Food
Eight treasures on the festive table
Updated: 2011-02-08 07:36
By Shi Yingying (China Daily)
Shanghai
There's only one dessert that truly deserves pride of place on the Shanghainese family's Chinese New Year Eve reunion dinner - a pile of tender and sticky rice topped with candied fruit and stuffed with a center of sweetened red bean paste. This is babao fan, or eight treasures rice pudding.
Risotto may easily win awards as the most clichd dish of the decade, but it is this sweet rice pudding that brings comfort during the cold, wet nights of a Shanghai winter.
Baboa fan - a colorful pile of sweetness and good wishes. Provided to China Daily |
The rice pudding is steamed and fragrant with its topping of preserved plums, dates and the finishing touch of an osmanthus sauce drizzled over the piping hot pudding.
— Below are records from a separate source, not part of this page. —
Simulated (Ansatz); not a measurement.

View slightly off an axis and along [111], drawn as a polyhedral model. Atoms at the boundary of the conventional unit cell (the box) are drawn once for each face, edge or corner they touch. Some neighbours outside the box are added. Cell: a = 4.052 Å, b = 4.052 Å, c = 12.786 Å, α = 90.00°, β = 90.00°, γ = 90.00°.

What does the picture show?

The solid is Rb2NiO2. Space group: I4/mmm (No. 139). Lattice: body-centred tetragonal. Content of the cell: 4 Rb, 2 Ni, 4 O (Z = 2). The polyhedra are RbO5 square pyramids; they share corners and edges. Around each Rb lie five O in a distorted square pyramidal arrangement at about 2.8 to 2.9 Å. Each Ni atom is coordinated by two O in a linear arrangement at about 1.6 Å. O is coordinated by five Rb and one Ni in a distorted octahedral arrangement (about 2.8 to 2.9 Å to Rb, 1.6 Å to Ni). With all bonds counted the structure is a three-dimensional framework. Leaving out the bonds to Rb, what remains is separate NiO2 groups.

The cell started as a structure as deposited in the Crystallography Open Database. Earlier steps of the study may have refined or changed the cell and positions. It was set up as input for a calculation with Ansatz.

Eating is not supposed to be a transcendent experience and there is no need to decipher flavors, or to justify its price, according to Shanghainese Miranda Yao, who learnt how to make the rice pudding in the city where she grew up.
For her, some of the most powerful recollections are those infused with the scent of the eight-treasure rice pudding and family.
"We never cut it into equal portions, never. The traditional way of serving it on the big round table with family around is to have a spoon in everybody's hand and you get to pick your favorite part - whether it's the rice itself, candied fruit or red bean paste," she says.
"I don't exactly know the origin of the name, but in the old days when there was not much available, people put leftover nuggets of lotus seeds, gingko nuts, raisins, honeydew, preserved peaches, pear, ginger and plums on the steamed rice - I guess that's the eight treasures," says Yao. "It is a dessert meant to seem decadent, without the embellishment of expensive ingredients."
Bolstered by her childhood memories of this Shanghai dessert, Yao now runs a small cooking studio that offers classes teaching novice cooks how to make the eight-treasure rice pudding before the Lunar New Year every spring.
In the chilly winter of Shanghai, this is the dish to delight the children, heal the soul or feed a family. It is the kind of dessert, like fruit cake at Christmas, that is made to reconnect with memories. That's the real treasure.